CEO of Sunrun Explains the Future of Solar Power

Every day, the clean energy revolution is creating new jobs for American workers. As part of an ongoing series, Sierra asked one of them to tell us her story.

By Reed McManus

April 6, 2015

Lynn Jurich, CEO, Sunrun, San Francisco, California

Lynn Jurich, CEO of Sunrun, in San Francisco. | Photo by Carl Costas

Sunrun pays to install a solar system on a person's roof. There's no up-front cost for homeowners. They then buy the power from us, typically at 20 percent less than what their utilities charge. We take care of all the maintenance. Homeowners save money immediately. We're in 12 states now. Solar leasing tends to be competitive in markets where power prices are expensive—the Northeast, Southwest, Hawaii. As costs keep coming down, we'll be competitive in more states.

Sunrun's cofounder, Ed Fenster, and I started the company because we had seen this business model—it's called solar-as-service, power-purchase agreements (PPAs), or solar leasing—work for businesses. When Walmart entered into solar PPAs, a lightbulb went off for us: If Walmart is doing this, it's got to be cost-effective. That's the key for homeowners, too. Nobody thought it would work at the residential level. People think of energy as a big asset that you send over poles and wires. The strength of the "distributed" model is that you can make energy on-site, which is much more efficient than having to transport it and lose energy along the way. 

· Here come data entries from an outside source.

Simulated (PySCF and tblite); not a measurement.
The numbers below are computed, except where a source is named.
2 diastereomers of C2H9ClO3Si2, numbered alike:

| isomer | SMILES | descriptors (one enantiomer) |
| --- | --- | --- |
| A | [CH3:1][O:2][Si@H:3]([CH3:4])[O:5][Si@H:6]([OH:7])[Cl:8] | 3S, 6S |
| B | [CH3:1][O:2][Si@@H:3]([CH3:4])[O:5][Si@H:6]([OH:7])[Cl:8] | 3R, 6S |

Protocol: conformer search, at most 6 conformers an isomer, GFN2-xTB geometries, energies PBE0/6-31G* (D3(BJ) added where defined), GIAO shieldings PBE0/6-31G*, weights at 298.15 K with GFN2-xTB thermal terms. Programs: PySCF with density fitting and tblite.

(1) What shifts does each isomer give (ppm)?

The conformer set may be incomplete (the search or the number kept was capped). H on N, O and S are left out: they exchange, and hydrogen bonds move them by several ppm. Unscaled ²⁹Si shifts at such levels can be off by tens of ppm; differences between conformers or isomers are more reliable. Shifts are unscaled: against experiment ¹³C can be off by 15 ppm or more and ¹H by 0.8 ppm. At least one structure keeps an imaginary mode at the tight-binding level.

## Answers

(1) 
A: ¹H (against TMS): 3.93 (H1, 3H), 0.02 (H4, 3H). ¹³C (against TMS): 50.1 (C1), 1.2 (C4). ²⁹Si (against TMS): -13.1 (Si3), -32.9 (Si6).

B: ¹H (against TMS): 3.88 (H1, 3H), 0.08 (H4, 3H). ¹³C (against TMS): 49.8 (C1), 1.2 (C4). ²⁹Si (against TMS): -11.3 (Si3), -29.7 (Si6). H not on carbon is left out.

For three to four years, it was unclear whether the company was going to make it. We benefited from the fact that solar's costs have come down faster than we would ever have guessed. Today, nearly 70 percent of homeowners with solar get it through the solar-as-service model. A lot of people think that since oil is cheap and we've got all this natural gas, residential energy prices will come down. But energy prices are tied to investments in infrastructure and the grid, and this country is  underinvested in those areas.

If I was motivated by financial gain, my career would have accelerated faster doing anything else. But I love trying to simplify big, messy things. I was attracted to better, more efficient, cleaner energy. By 2006-07, it became clear that solar power would change how energy gets created and deployed.

Solar is such a win-win for job creation and customer savings that it's going to continue to grow at substantial rates. In California, the solar industry employs more people than the state's three big investor-owned utilities—54,000 jobs versus 50,000 for the three utilities. About 0.3 percent of homes across the country have solar. When wireless phones were starting out, many people said they would replace only 2 to 3 percent of landlines. Certainly that hasn't been the case. Solar has the same potential.

Over the last few years, the traditional providers of electricity have challenged us in about 40 states, trying, for example, to impose fixed charges on solar customers. We've won all the major challenges. We have the facts on our side, and the public, utility commissioners, and politicians agree with us.

We have to plan our business for all eventualities. For instance, the federal solar investment tax credit dropped from 30 percent to 10 percent in two years. What we have in our favor is that our costs have declined about 10 percent every year.

I'm so head-down in my work that I hardly perceive the media attention I get for being a female CEO. But it's important for people to see role models. Part of our challenge as women entrepreneurs is that the venture capital community that typically funds these businesses tends to be heavily male. It's subconscious. You fund people like you. It's a great thing when more women in these roles become visible.

I have yet to achieve that wonderful word "balance." But I love the outdoors. My husband calls me a "supertaster" of clean air and water. We just took a trip to New Zealand, hiking the Routeburn and Queen Charlotte Tracks.

I'm expecting my first child. We'll see how that changes things. The natural world is a gift as well as a human right. Having a child makes it all that much more personal. Not that I needed to up the intensity.

Jurich is a former director of The Sierra Club Foundation. She and her company, Sunrun, have donated to the Sierra Club and The Sierra Club Foundation. This article was funded by the Sierra Club's Beyond Coal campaign.